Finding a convenient and dependable method for mounting bearings frequently presents a difficult challenge, particularly in modern equipment where operating conditions can be severe. Tolerance rings provide a simple and cost-effective way of addressing this challenge, says Stuart Kelly, Appliance Product Manager at Rencol Tolerance Rings.
Mounting methods for bearings are many and diverse, with a simple interference fit still used in many applications. While apparently straightforward, this traditional mounting method has many shortcomings, not the least of which is that it relies on costly precision machining of the bearing housings. It is also intolerant of misalignment, thermal expansion and prolonged high levels of vibration.

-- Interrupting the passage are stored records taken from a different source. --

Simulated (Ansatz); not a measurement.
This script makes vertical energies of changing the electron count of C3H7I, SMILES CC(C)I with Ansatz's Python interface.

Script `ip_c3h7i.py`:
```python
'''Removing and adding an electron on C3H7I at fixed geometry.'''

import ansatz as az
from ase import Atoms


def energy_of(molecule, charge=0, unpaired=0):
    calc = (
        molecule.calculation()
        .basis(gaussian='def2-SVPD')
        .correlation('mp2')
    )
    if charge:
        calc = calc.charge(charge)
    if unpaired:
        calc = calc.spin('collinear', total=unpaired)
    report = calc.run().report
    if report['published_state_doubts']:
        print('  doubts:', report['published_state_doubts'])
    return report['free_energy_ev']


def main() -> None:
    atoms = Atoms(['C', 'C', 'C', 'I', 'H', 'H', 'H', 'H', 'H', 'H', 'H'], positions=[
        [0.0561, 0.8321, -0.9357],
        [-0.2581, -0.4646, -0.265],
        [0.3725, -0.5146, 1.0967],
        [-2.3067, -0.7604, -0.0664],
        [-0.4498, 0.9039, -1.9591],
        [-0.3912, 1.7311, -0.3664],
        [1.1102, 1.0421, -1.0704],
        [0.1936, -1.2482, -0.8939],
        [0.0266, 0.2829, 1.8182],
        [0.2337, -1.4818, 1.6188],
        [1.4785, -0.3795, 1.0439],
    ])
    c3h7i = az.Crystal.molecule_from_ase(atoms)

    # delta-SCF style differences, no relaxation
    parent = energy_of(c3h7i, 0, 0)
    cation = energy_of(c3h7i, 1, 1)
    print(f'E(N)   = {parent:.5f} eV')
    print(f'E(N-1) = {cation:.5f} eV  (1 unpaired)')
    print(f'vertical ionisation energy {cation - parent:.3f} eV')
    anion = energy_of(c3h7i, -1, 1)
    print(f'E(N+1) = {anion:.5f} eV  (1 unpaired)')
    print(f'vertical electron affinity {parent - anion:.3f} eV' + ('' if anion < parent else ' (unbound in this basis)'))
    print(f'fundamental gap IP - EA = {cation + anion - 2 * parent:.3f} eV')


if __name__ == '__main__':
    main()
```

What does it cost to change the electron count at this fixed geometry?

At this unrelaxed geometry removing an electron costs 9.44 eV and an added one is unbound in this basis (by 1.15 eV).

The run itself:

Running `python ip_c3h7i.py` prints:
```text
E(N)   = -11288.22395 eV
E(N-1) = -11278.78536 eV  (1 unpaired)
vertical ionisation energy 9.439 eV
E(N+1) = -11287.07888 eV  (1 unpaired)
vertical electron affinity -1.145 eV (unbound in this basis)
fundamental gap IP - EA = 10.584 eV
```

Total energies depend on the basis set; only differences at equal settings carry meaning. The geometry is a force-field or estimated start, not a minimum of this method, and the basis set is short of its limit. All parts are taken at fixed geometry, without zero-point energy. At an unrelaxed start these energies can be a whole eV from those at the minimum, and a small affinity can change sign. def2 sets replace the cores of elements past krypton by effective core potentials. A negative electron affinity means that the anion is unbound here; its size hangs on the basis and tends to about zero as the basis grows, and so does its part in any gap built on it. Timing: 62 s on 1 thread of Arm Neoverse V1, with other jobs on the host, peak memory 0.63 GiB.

For this reason, many other mounting methods have been developed, including the use of O-rings, circlips, screws and plastic cups. Unfortunately, these all add to assembly cost and complexity without providing a comprehensive solution.
None of the methods mentioned, for example, can accommodate even minor misalignment, a factor that all too frequently contributes to premature bearing failure. The methods are also poorly suited to applications involving differential thermal expansion between the bearing and the housing as frequently occurs, for example, when steel bearings are mounted in aluminium alloy housings.
However, there is a light at the end of the tunnel – a bearing mounting solution that overcomes all of these problems, while also being inexpensive, straightforward to use, and reliable. That solution is the tolerance ring, and its merits are leading to it being adopted more and more widely for mounting bearings. Nevertheless, it is still only being used in less than 10% of those applications where it could deliver benefits.
Tolerance rings are deceptively simple devices; they are radially sprung steel rings that are designed to be press fitted between two mating components, such as a bearing and its housing. They are, in other words, a special form of frictional fastener.
Typically manufactured from high quality spring steel, stainless steel or specialist spring materials, bearing mount tolerance rings are available as a range of standard products. Of course, for applications requiring some customisation, a dedicated design and engineering team is on hand for assistance that can produce initial concept designs within a couple of weeks. All types of tolerance ring, however, have one essential characteristic in common – a series of protrusions or ‘waves’ around their circumference. Each of these waves acts as an individual radial spring which, when the tolerance ring is in situ, transfers forces between the mating components.
In bearing applications, the tolerance ring acts as a spring fastener between the bearing and the housing thereby allowing the tolerance on the housing to be greatly relaxed. This, for example, could allow the design to change from a metal housing with a tolerance of ±0.005mm to a plastic BMC housing with a tolerance of ±0.025mm and a draft angle of one degree. The savings to the customer are significant now that they can use ‘as moulded’ parts rather than invest in costly finishing operations to control the tolerance to a smaller range. The spring characteristics of the ring compensates for this larger tolerance band easily whilst retaining the bearing.
In a similar way, the tolerance ring automatically provides compensation for differential thermal expansion between the housing and the bearing over a wide temperature range. Additionally, the sprung nature of the coupling between the components greatly reduces or even eliminates the adverse effects of minor radial or axial misalignment.
Further benefits are provided by tolerance rings at the assembly stage. No ancillary fixings are needed and assembly forces are much lower than with a plain interference fit, yet the bearing is just as securely retained. The fitting process is exceptionally straightforward. The tolerance ring is simply sprung into the housing, and the bearing press fitted into position.
Should it ever be necessary to remove the bearing from the housing, this is also made easier by the lower forces needed when working with tolerance rings, and by the elimination of the risk of the bearing ‘freezing’ in place in its housing.
In service, the key benefit of tolerance rings is undoubtedly their reliability but they can also offer other useful advantages. They are good, for example, at damping vibration and helping with noise reduction. This can be particularly important in equipment operating at high rotational speeds, or in high quality products were near-silent operation is a prerequisite.
Typically costing just a few pence each, tolerance rings can be supplied in versions to suit almost every bearing mounting application – the smallest practical ring diameter is around 4mm, and there is no practical upper limit on size.
Special types are also available for particularly demanding applications, such as the tabbed rings that guard against the tolerance ring “walking” out of their housings when the bearing is subjected to high levels of vibration.
In almost every application, the problems so often associated with devising an effective mounting method for bearings can be completely eliminated by using tolerance rings. They’re inexpensive, they’re easy to use and their benefits are numerous, so why not evaluate them for your next project?